Proclaimer Blog
Are you allowed to preach just on a single verse at Cornhill?
Well, yes, you are. Indeed we actively encourage students to learn how to do so wisely. Of course there were some good reasons why in recent decades many preachers moved away from the frequent single-verse habit of their predecessors:
• it could readily lend itself to preaching verses out of context;
• done as the staple diet, it prevented consecutive exposition through whole books;
• it assumed greater Bible literacy in congregations than is now often the case;
• preachers could rather easily choose to preach on just their favourite topics.
There have been some real gains in this shift, and it’s wise to try to hold on to them. But when students ask (as they occasionally do) ‘how can I preach on a single verse and still do all the things Cornhill trains me to do with the text?’, that’s probably a signal that we need to work at not losing the ability to preach well from a single verse. Choosing a single verse as your text is, after all, doing nothing more radical than just opting to preach on a pretty short text. There are of course still some dangers out there into which the unwary and lazy may fall:
• preaching the context rather than what my text actually says;
• conversely, preaching my text without controls from its context.

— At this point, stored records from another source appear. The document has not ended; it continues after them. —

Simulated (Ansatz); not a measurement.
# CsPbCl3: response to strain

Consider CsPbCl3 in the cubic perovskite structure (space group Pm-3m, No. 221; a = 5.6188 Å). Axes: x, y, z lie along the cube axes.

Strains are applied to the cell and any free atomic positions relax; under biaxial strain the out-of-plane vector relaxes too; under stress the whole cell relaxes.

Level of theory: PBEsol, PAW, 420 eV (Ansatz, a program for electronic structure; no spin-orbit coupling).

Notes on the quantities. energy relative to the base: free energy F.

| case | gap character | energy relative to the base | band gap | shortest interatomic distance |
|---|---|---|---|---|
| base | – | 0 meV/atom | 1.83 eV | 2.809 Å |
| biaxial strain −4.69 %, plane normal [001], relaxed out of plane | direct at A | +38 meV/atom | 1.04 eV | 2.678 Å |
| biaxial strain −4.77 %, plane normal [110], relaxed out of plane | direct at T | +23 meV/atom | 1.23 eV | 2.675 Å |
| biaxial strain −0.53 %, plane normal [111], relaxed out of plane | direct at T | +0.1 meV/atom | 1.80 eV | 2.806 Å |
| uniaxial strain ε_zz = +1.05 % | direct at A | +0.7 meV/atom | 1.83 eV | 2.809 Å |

However there are some benefits from occasional single-verse preaching, when done well:
• less time is normally spent in the sermon on text-explanation, leaving more time for application – whereas many of our sermons are imbalanced the other way;
• it can summarise the heart of the message of a complex book or chapter in a single verse (debatable examples of whole-book summaries, for my money, are Galatians 5.5; James 4.4; 1 John 5.20);
• in speaking situations where brevity, crystal clarity and directness are essential – funerals, short evangelistic talks, Christmas services, etc. – a single verse may well be the most sensible way to go.